Current stresses on the U.S. energy grid presents cause for concern. With an aging infrastructure and growing energy consumption, major outages may become an increasing phenomenon. The specter of terrorism also looms large: Experts say jihadis in Iraq have proven adept at disrupting the electrical grid in that country and could easily apply that same skill set in the United States.

Pushed to the Limit

The U.S. electrical grid—the system that carries electricity from producers to consumers—is in dire straits. Electricity generation and consumption have steadily risen, placing an increased burden on a transmission system that was not designed to carry such a large load. According to the American Society of Civil Engineers, paltry investment in the aging infrastructure caused transmission capacity to drop 19 percent annually for the decade between 1992 and 2002. Since then, utility companies have begun sinking more money into transmission capacity, currently spending $3 billion to $4 billion a year. As a result of recent deregulation, some utilities own transmission lines and others do not, but the law requires transmission capacity to be shared, leaving companies unsure about major investment in transmission assets.

Unfortunately, these new investments will not alleviate the stress on the transmission grid: While transmission capacity is projected to increase 7 percent in the next decade, demand will rise some 19 percent. As a result, consumers will incur higher costs and blackouts could become more frequent

Prospects of Terrorism

Attacks on infrastructure are an almost daily fact of life in Iraq. Experts caution the war in that country will produce a whole generation of terrorists who have honed their skills sabotaging infrastructure. In his recent book, The Edge of Disaster, CFR security expert Stephen E. Flynn cautions, “The terrorist skills acquired are being catalogued and shared in Internet chat rooms.” But when it comes to Iraq’s electrical grid, RAND economist Keith W. Crane says terrorists are not the main cause of disruptions: “Most of the destruction of the control equipment was looting,” he says.

Either way, Clark W. Gellings, vice president of the Electric Power Research Institute, an industry research organization, thinks the U.S. grid is an unlikely target. “It’s not terribly sensational,” he explains, “The system could overcome an attack in hours, or at worst, days.” That said, attacks on electricity infrastructure could become common in future warfare: The U.S. military has designed and entire class of weapons designed to disable power grids.

Managing Risk

Overgrown trees alone did not precipitate the massive 2003 blackout. The greater cause was a grid so overloaded it had become unstable. The trees merely provided the catalyst for a chain reaction that, had the system been operating stably, never would have been possible. The North American Electrical Reliability Corporation (NERC) is responsible for ensuring such conditions are not repeated. NERC’s president and CEO, Richard P. Sergel, explains that three of his agency’s standards were not being met when the lights went out across the Northeast that summer: Trees went untrimmed, operators lacked the proper training, and monitoring systems showing the grid’s condition in real-time were not in place.

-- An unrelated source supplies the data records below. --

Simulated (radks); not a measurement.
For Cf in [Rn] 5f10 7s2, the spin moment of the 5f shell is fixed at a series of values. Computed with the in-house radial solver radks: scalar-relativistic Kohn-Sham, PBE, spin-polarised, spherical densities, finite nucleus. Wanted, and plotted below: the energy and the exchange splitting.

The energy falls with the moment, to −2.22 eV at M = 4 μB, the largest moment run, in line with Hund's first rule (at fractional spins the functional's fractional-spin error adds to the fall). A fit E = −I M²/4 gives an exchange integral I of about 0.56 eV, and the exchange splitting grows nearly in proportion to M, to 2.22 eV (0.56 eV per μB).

Since its inception in 1968, NERC’s regulations for operating power grids have been voluntary. But in 2005, Congress asked the Federal Energy Regulatory Commission (FERC) to designate an organization to establish and enforce rules of operation for the nation’s electrical grid; it settled on NERC, which assumes the responsibility on June 4, 2007.

When this happens, NERC guidelines for safe operation of the electrical grid, which are currently voluntary, will become mandatory. Under NERC’s oversight, Sergel says, consumers can rest assured the conditions that made the 2003 blackout possible will not be replicated. “No matter how stressed the system is,” he says, “We still insist it operate stably.” At times this could mean less reliable service; brief, managed outages could occur in order to avoid overburdening the system and risking massive failure. Such was the case in Texas in April 2006, when hundred-degree temperatures pushed energy demands beyond the capability of the transmission infrastructure. Though not everyone had power all the time, the relatively brief service interruptions helped allay a massive system failure.

Inherently Vulnerable

With some 160,000 miles of high voltage lines and 250,000 substations, the U.S. power grid remains open to a host of threats. “It’s extremely difficult to harden,” says Gellings.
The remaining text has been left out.